The fun thing about watching chess in the Internet age is that you have no shortage of ideas about what’s going on. Yesterday, around move 40 of the 12th and final game in the World Chess Championship, defending champion Vishy Anand had either all but officially retained his title, blundered away his advantage, come up with some diabolical plan or run off to a corner to sing Carry On My Wayward Son in a fetal position.
Former world’s women champion Susan Polgar was among those who thought Anand had blown it on move 40, which was the last move before more time was added to the players’ clocks. He had a 40th-move mistake earlier in the match but was under much more time pressure in that game.
Polgar has since revised her post, but at the time, she was stunned. Before Anand played, she posted this: “40. Rf8+ The last hope for Topalov is for Anand to blunder with Kg7.”
Which is, of course, what Anand played. “Blunderfest,” screamed one of her commenters, in reference to that and an earlier blunder (confirmed upon further analysis) by challenger Veselin Topalov.

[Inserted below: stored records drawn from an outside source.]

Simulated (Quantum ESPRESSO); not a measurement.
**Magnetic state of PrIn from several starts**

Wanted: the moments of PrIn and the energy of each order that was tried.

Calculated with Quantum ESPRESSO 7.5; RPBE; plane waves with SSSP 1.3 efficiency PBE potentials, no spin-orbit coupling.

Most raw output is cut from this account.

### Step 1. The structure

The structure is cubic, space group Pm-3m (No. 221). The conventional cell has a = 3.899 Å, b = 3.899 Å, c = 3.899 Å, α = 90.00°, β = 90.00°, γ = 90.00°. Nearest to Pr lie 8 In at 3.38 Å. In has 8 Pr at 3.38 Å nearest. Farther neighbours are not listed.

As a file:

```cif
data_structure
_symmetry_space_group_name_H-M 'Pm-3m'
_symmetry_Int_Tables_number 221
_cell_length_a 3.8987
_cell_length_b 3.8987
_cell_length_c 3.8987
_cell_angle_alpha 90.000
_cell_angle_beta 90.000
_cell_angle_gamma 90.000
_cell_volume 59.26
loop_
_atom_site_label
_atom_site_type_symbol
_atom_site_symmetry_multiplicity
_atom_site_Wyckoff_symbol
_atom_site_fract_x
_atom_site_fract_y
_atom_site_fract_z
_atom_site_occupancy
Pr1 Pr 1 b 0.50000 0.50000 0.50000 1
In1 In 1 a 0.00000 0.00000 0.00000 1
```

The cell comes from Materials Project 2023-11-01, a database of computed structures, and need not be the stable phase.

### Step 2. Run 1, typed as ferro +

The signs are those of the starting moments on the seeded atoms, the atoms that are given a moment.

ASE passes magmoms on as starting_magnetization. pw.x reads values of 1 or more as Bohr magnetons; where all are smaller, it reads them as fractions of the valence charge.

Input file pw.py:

Over at Mig Greengard’s Chess Ninja Daily Dirt blog, several commenters were running computers to help them analyze the game for themselves. They found Kg7 wasn’t so bad after all.
Then Mig chimed in: “Did she really say that? Bizarre. Why would such a strong player, and she’s very strong, rely on 5 seconds of computer eval. … Maybe someone else with a comp is filling in for Susan at the moment. And he/she needs a quad-core.”
For the record, Polgar had said earlier that she wasn’t using computer analysis.
Anand made a few more surprising moves down the stretch, running contrary to several commenters’ suggestions that were bolder but may have backfired. The champion instead showed why he’s the champion, squeezing an advantageous position into a win.
Did either player fall apart on the big stage with big stakes? Jennifer Shahade, the chess organizer/commentator/writer/grandmaster, isn’t interested in second-guessing:
“I think it’s hard to be objective about the level of their play if you are exposed to computer analysis, which makes things too easy to find 🙂 That’s why I never do live commentary running an engine.”
You may have seen Shahade recently on ESPN2’s First Take or on in this promo for the U.S. Chess Championships, in which she and her brother compete to name the competitors:
Hikaru Nakamura is the last player named, but he’s also the favorite. He’s the defending champion and the highest-rated player. He isn’t just going to St. Louis for the U.S. Championships — he has relocated there because of the burgeoning chess scene.
“I think he’ll get great support there and this will help increase his chances of seizing the World Championship crown,” Shahade says. “I love Nakamura’s style, so I certainly will be rooting for him all the way.”
Geography, though, matters a little less in the Internet era. Shahade says Nakamura, who became a grandmaster at 15, “pretty much grew up” on the Internet Chess Club. And Shahade’s brother, Greg, is the commissioner of the U.S. Chess League, which eliminates travel costs by competing online.
Nakamura isn’t set to compete for the world title just yet. Gata Kamsky, who played Anatoly Karpov for one of the two pre-unification world titles in 1996, came back from a hiatus of several years in 2004 and worked his way back into the world championship cycle, losing to Topalov in the match that determined Anand’s challenger.
“I believe in Gata Kamsky,” Shahade says. “He’s a determined fighter.”
That doesn’t mean he’s taking up the new sport of “chessboxing,” though, which has drawn some publicity just because it seems so strange. Not that it’s strange to want some exercise while playing — Shahade sometimes gives demonstrations while hula-hooping. (Surely someone is hard at work creating hula-chess for the Wii.)
Clearly, the sport’s image is changing. Shahade, who wrote Chess Bitch: Women in the Ultimate Intellectual Sport (not quite as lurid as the title implies, but a compelling exploration of gender and competition), is one of many chess players encouraging more women to play. Her organization 9 Queens teaches girls and at-risk youths to play. Polgar has set up shop at Texas Tech. Women’s world champion Alexandra Kosteniuk keeps up a dizzying travel schedule.
And if you’re bored with fantasy baseball and can’t wait until fantasy football, play fantasy chess. My team is Nakamura, Shulman, Hess, Lenderman, Shankland and Krush. Catch me if you can. Tournament games start Friday.